There have been many developments around the globe in relation to cryptocurrencies. Regulators in the United States (US) and Lithuania have provided further clarification on the application of securities laws to tokens and token offerings, while the Reserve Bank of Australia (RBA), International Monetary Fund (IMF) and the Hong Kong Monetary Authority (HKMA) have spoken on cryptocurrencies in relation to central banks.
- Australia: The head of the Payments Policy Department at the RBA, Tony Richards, has spoken on cryptocurrencies and DLT. Examining the potential for cryptocurrencies to act as money, Richards indicated that where there is a trusted central entity in a well-functioning payment system, there may not be a need for cryptocurrencies. As such, there is little reason for the RBA to issue an e-AUD though Richards maintained that the RBA was keeping an “open mind”. Richards also spoke on the potential of DLT, but suggested that permissioned shared ledgers were more likely to be used than trustless blockchain solutions.
- US: The Director of the Division of Corporation Finance at the US Securities and Exchanges Commission (SEC) spoke on the application of US securities laws to digital asset transactions. Re-emphasising that the Howey test should be applied taking into account the economic realities of the digital assets – that is, the circumstances surrounding the digital asset and the manner in which it is sold – the Director notably commented that in his opinion, if the network on which the token functions is sufficiently decentralised, the assets may not represent an investment contract. For example, Bitcoin and Ether, as they are today, no longer constitute securities.
- United Kingdom: The Financial Conduct Authority (FCA) has released another warning on the possible risks associated with cryptoassets. Addressing financial firms in a ‘Dear CEO’ letter, the FCA suggests appropriate actions for firms to consider in implementing a risk-based approach in relation to cryptoassets.
- Belgium: Just as the US SEC did last month, regulators in Belgium have jointly created a website highlighting the risks of investing in cryptocurrencies and initial coin offerings (ICOs). Significantly, the website allows users to plug in the URLs of companies to cross-check against websites detected by Belgian regulators to be operating without a valid licence.

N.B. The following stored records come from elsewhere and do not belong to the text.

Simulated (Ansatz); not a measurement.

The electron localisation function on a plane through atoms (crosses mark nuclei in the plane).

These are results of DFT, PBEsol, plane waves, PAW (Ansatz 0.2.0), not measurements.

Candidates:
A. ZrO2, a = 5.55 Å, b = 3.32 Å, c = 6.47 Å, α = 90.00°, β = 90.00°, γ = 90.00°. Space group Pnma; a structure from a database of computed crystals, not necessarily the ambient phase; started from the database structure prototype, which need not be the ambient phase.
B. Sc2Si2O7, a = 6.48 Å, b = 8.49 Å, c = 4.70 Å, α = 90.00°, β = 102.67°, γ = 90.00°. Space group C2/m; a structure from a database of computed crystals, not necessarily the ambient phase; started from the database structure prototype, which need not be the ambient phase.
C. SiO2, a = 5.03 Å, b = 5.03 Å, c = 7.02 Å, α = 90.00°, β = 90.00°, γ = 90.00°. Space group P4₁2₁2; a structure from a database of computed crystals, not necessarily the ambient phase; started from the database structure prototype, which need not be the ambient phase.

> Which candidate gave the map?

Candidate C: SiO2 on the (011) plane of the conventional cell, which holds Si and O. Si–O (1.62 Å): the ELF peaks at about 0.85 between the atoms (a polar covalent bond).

- Lithuania: The Ministry of Finance in Lithuania (Ministry) has released ICO guidelines for issuers, intending to improve transparency around the application of Lithuania’s regulatory regimes to ICOs. Like other regulators around the world, the Ministry has indicated that the features of and rights associated with tokens will determine whether, among other things, securities laws or the Civil Code will apply. The guidelines also cover tax and accounting in relation to tokens, and note that Lithuania’s anti-money laundering and counter-terrorism financing regime is being amended to bring digital currencies within its scope of operation.
- Hong Kong: The HKMA, Hong Kong’s de facto central bank, has stated that it has no plans to issue a central bank digital currency. The HKMA indicated that proposed efficiency gains of central bank digital currencies are dependent on the circumstances of a jurisdiction and that the capabilities of Hong Kong’s existing infrastructure and systems mean central bank digital currencies are less useful. The HKMA noted that it would require further study and more proof-of-concept work to assess the feasibility of using a central bank digital currency for payment applications.
- IMF: The deputy director of the IMF’s Monetary and Capital Markets Department has released an article entitled ‘Monetary Policy in the Digital Age’. While he acknowledges that crypto assets are currently too volatile and risky, and suffer from a lack of general trust, he asserts that central banks “must continue to carry out effective monetary policies” in order to remain competitive. Notably, central banks must strive to make fiat currencies more stable and attractive for use as a settlement vehicle, whilst regulators must ensure that crypto assets do not receive an unfair advantage from a lighter regulatory touch.
There have also been considerable developments in the blockchain and DLT space.
In the US, a bill introduced in Michigan has proposed that individuals falsely making, altering, forging or counterfeiting blockchain records may face imprisonment up to 14 years for doing so. Such a bill supports the notion of using blockchain records as ‘legal proof’. In Vermont, the governor has signed a bill legalising “blockchain-based limited liability companies” (BBLL companies), which are companies operating a business utilising blockchain technology for a “material portion” of its business activities. Under the bill, BBLL companies must specify whether the decentralised consensus ledger or database used is fully or partially decentralised, and whether it is public or private. BBLL companies may provide for its governance through blockchain technology and may adopt voting procedures using smart contracts carried out on blockchain. The creation of BBLL is notable in that it provides regulators and legislators with a means of regulating blockchain-based entities specifically through laws or regulations in future.
In Switzerland, the city of Zug has launched an e-voting pilot in conjunction with its digital identity trial. The pilot allows residents to use their digital ID to cast votes in a blockchain poll, though the government of Zug has indicated that the results of the poll will not be binding. The government intends to review the security of the polling system, primarily whether privacy can be ensured. The findings of the pilot are likely to be significant as blockchain has been proposed as a solution to removing election fraud while providing immutable records.